Hey Joe !
Just read your last instalment, "Escape from America". It was a strange feeling to watch your progress through all the discovery stages of eureka and rapture and fascination to the getting familiar stages of familiarity and solidarity to the final stage of resignation and quiet personal revolution. Strange in that I experienced many of the same reactions during my thirty plus years of itinerancy as an English teacher, sheepherder, boat nigger then captain, carpenter, and a few other things as I traced a crooked impulsive path around the Mediterranean, here and there in the States.
You're absolutely correct. The Empire, once, long ago, commonly known as the United States (" ... no entangling alliances ... " which I, in my childhood innocence actually believed) has become this ever more intrusive presence, this sinister foreboding of ever increasing quantities of noise and ignorance. Is there nowhere to go? I doubt it. It reminds me of the fatalism of the Morrocans who reacted to my tirades about things in general by counselling patience. That to enter into Evil's game is to be colonised by Evil. "Let the Evil run its course", they would say, "you know and we know that it can't last forever. We have been here for a long time and will be here when it has extinguished itself".
As an American trying to escape into something better, I had a feeling they were probably right, but it was still somehow difficult to rid myself of that “can do” kind of reaction when confronted with a problem. But as I thought about it, there came to mind a few examples like the Chinese one about the reed and the oak tree after a big storm which found the reed still firmly in place but the oak uprooted and dying; about the idea of choosing those things you can actually do something about rather than the ones you can't. Stuff like that.
I would love to come over and down there to see what you've got going, but, in a sense, I already know. If or when the day comes when email becomes a thing of the past and I'm still around, I know I'll always be able to put a letter in a bottle and, by the time it reaches your shores, it will be read by those who had known you and they will, no doubt, have an inkling and a good laugh.
We're preparing the boat for the long haul this year, and just may move aboard permanently. Who knows? I certainly don't, but try not to let it bother me. Too much.
Yes, it has been a rather long journey of discovery. Americans tend to think they can anticipate and control more than is truly possible. At first I was so anxious to live in Europe, having tasted it type of freedom for the first time, thanks to an invitation from my best friend, Ken Smith, to visit France (I'd been to Europe several times, but only as a tourist). But after a while reality set in and I realized that Europe, for all its social and human progress, is subject to the same global vicissitudes as America in the long run. Also, there was the matter of the fraudulent value of the dollar being exposed and the subsequent decline in its its value.
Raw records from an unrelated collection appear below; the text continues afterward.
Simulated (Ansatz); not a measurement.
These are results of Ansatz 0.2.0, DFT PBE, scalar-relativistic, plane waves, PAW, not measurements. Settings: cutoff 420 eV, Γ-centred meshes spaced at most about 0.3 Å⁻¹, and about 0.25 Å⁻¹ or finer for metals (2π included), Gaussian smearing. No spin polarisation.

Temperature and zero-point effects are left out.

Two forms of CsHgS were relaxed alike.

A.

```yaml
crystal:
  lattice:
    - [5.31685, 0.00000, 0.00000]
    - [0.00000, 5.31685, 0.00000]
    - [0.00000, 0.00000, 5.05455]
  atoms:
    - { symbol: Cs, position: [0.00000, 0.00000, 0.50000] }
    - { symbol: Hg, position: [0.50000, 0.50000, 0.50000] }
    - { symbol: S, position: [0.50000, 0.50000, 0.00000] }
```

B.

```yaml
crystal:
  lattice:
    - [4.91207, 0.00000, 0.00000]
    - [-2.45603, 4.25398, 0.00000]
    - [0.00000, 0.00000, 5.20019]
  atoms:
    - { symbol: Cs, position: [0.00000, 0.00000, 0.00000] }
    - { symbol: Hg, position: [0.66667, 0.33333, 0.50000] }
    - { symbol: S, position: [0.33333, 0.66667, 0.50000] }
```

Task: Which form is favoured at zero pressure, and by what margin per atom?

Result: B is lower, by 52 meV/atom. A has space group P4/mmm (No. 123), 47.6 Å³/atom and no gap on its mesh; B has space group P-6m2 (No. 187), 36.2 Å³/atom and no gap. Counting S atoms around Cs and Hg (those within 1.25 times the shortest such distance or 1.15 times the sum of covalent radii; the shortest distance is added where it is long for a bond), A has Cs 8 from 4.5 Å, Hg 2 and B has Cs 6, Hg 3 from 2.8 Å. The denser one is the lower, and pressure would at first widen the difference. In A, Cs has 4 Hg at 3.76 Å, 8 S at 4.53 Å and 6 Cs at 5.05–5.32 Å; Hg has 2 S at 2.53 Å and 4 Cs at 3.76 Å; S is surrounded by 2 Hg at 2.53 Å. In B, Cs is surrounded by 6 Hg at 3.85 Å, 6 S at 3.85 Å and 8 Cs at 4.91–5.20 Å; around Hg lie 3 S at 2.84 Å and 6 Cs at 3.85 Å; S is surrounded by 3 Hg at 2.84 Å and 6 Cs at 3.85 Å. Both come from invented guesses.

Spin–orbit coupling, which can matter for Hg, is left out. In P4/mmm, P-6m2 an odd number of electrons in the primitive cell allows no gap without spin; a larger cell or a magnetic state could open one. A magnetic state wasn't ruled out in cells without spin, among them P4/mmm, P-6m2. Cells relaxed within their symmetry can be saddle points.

Like you, I have a hard time with the "Let evil run its course" school of thought. The American culture, unlke the ancient one of the Morrocans, sprang from the womb of The Enlightenment, which necessarily implies self-realization. Luckily, about halfway along in the search for a more meaningful existence than is possible in America today, spiritual and artistic aspects emerged which clarified matters quite a bit. They balanced the political anger and acted as a truer compass.
I do hope you and your lady can come to sail the coast of Belize and visit. The Caribbean is one hell of a varied place, from French Martinique (a tropical Provence, if you can imagine that) to Cuba and St. Kitts. Sure this is the Third World, but Belize's coast is more like some funky version of Gauguin with cheap appliances and a happy attitude. (The people in Gauguin's paintings are never smiling, are they?)
My cabana is about the equivalent of a good fishing shack in America, which is more than adequate as housing goes down here. Tonight I am cooking red beans stewed in pigs' tails (skinned, chopped in links and smoked in mango wood) and hudut, a Garifuna dish, with fresh caught snapper.
Wish you and you love could be at the table with all of us when the stars come out, the bitters are poured and the talk turns to the sea and life.